Hacker News new | ask | show | jobs
by srajabi 1277 days ago
Great site!

I feel like it's missing some things though:

* Data Entry -- OCR and the like

* Data Retrieval -- Don't search engines still qualify as AI

* Sorting mail?

* Other factory use cases like removing undesirable tomatoes: https://www.youtube.com/watch?v=aYQ_5c6m8Is

* Many others I'm not thinking of...

3 comments

Is OCR that good yet? From what I've seen, it's good if you have uniform text in a single standard-looking font. When layout or font varies widely, or there's extraneous stuff on the page (for instance: headers, footers, page numbers, marginal notes, same-page footnotes, low quality source material with marks on it, or scan artifacts), quality degrades. Good OCR engines I've seen can still OCR all the things and present them in a somewhat readable text format, but general intelligence (human or AGI) allows quick, automatic recognition of different sections of text that a narrow OCR AI struggles with. A human or AGI knows this text and that text are both blockquotes, or marginal notes, and instinctively attaches semantic meaning to each area, font, style, color encountered. An OCR engine struggles to get beyond blocks of text each with their own margins and no semantic meaning attached, leading to markup hell.

To highlight the limitations, look at an OCR'd version of a technical book with code samples and different fonts and styles that have different meanings, and that has both footnotes and endnotes. The text will be readable, but disorganized, probably inconsistent styling, and even if some footnotes and endnotes are linked by a good engine, I suspect that's less than fully reliable. For the purposes of reading the book, I'd rather have the scanned pdf with page images for reading, with the OCR'd text as the text layer for searching.

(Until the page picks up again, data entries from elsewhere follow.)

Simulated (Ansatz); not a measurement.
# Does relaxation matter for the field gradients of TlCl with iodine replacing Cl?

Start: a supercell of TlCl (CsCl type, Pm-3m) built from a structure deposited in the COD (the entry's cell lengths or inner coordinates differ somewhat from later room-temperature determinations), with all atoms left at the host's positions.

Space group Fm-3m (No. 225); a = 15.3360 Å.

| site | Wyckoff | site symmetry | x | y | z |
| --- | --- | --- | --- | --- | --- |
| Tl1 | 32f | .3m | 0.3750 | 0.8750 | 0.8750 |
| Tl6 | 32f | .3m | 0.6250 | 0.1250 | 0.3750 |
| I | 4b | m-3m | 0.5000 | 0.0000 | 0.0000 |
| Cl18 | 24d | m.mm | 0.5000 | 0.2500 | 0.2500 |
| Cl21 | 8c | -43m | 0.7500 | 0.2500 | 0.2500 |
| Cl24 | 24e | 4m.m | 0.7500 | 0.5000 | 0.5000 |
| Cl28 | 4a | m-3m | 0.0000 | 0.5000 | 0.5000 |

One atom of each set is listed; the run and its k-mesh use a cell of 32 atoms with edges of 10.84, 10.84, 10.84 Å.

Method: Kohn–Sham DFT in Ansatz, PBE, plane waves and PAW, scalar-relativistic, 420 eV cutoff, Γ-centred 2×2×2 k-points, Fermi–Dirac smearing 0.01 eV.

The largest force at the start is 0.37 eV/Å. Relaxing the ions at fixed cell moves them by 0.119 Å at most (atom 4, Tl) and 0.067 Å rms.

Lower-quality source images seem to cause major problems for tesseract, and even ABBYY judging from archive.org text conversions. Those engines confuse more ambiguous letter or punctuation combinations, while humans can still read the images without much trouble.

Thanks! It's definitely a short list at this point. I had a few more items in mind but was too eager to share it. I will add some of your suggestions in the coming days.
I feel that AI can do away with 90% of the KPO industry. Most of that is just grunt work being done by a lowly paid human halfway across the world.